But new Chinese research into damage of the test site, hints that leader Kim Jong-un's promise maybe a hollow one. Reuters' Malcom Foster explains.>> Some experts say that the latest test that North Korea conducted there, which it claims was an H-bomb, was so large that it damaged most of the tunnels up there, and the site is no longer usable.
So by saying it's dismantling this site, it's really giving up nothing, cuz it doesn't work.>> For other skeptics, it's not enough for Pyongyang to simply shut the site. They say that if leader Kim Jong-un is really serious about dismantling the testing program, he needs to let inspectors visit the site.
But getting the North Korean leader on board with inspections, could be tough. Some experts say the reason he volunteered to shut down testing in the first place, was to avoid negotiations over the matter. Pyongyang's surprising pledge might also be part of a new strategy.>> It may be trying to show to the world that it is strong, that testing is for new comers.

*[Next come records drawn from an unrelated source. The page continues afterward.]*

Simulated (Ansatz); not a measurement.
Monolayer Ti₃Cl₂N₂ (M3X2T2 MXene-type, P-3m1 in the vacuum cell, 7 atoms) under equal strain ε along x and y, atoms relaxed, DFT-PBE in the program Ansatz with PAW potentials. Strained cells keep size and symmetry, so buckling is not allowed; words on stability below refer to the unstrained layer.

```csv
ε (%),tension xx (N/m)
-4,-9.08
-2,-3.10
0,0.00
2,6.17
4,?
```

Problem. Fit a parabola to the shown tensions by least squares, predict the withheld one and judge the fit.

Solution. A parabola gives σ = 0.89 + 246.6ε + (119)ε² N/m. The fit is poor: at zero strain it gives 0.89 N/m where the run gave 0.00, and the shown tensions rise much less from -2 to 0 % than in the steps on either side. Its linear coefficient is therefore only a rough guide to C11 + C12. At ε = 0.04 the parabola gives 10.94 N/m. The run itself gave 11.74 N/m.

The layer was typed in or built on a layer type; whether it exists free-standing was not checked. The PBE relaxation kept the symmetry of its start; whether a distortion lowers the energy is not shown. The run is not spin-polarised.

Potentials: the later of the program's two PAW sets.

It's a sign of technological immaturity. We are now a nuclear power, we're part of the nuclear club. You better respect us. Deal with it.>> This may be a message not only for South Korea ahead of Friday's summit, but also for the United States. Kim Jong-un is set to meet with Donald Trump within the next couple of months.
The US President is expected to test North Korea's new openness, by pushing for inspections.